Economics and futurism are topics that are currently fascinating me. So in this thread I will be posting relevant articles, personal strategies and my own theories about these particular dynamics of the future. Feel free to respond with your own contributions, I will probably just keep posting in this thread even if no one responds.... [lol]
The Care Economy
Increasing automation will gradually make people more productive, reducing the manpower required, and making some people redundant. In the short term, this is tolerable since new jobs are being created by new industries and services which means a shift towards and information economy. However, as machine intelligence gradually increases and applications and services more sophisticated, increasing numbers of knowledge workers and other information workers will also lose their jobs. Agencies and middlemen first, information gatherers and analysts and value adders later. Finally, information creators will also suffer from substitution. Many of the professions throughout these levels are vulnerable to massive substitution by machine intelligence. Thus, jobs which require knowledge, creativity, decision making or other intellectual skills, or almost any manufacturing or manual job, are liable to disappear.
Only jobs where people are an essential component of the service, such as caring and personal services are really safe (even here, some parts of the job which are intellectual are open to substitution). Many of the new jobs being created now or in the near future are transient. Jobs such as counselling, raising children, waiting in restaurants, hairdressing etc are good examples of jobs where substitution is unlikely for the foreseeable future. Some low paid jobs also may be uneconomic to automate, such as street cleaning.
As a result of this trend, there will come a point where increasing automation will benefit the firm but cost the country a greater amount. At this point at the latest, capitalism will have peaked and will begin to decline.
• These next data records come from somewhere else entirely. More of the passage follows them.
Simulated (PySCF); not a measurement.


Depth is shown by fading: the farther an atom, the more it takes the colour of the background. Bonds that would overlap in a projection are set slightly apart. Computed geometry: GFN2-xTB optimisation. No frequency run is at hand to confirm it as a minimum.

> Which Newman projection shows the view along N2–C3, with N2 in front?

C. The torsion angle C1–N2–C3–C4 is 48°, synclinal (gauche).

The obvious result of this long-term trend is a shift of value in jobs away from knowledge or skill, towards caring roles where workers are valued because they are people and their output is basically human interaction. Differentiators are then personality, warmth etc, rather than efficiency. We may call this the care economy. It is interesting indeed that many such jobs today are valued much less than the intellectual professions. Nevertheless, intellect seems easier for computers to learn than supposedly more simple human interaction skills.
It is also interesting that this economy will have very different demographic characteristics. While there is currently a premium on the energy, fast thinking and creativity associated with youth, the skills that may become most valued are those we tend to think of as wisdom, life experience and basic human warmth. Older people will find that they are no longer at a disadvantage.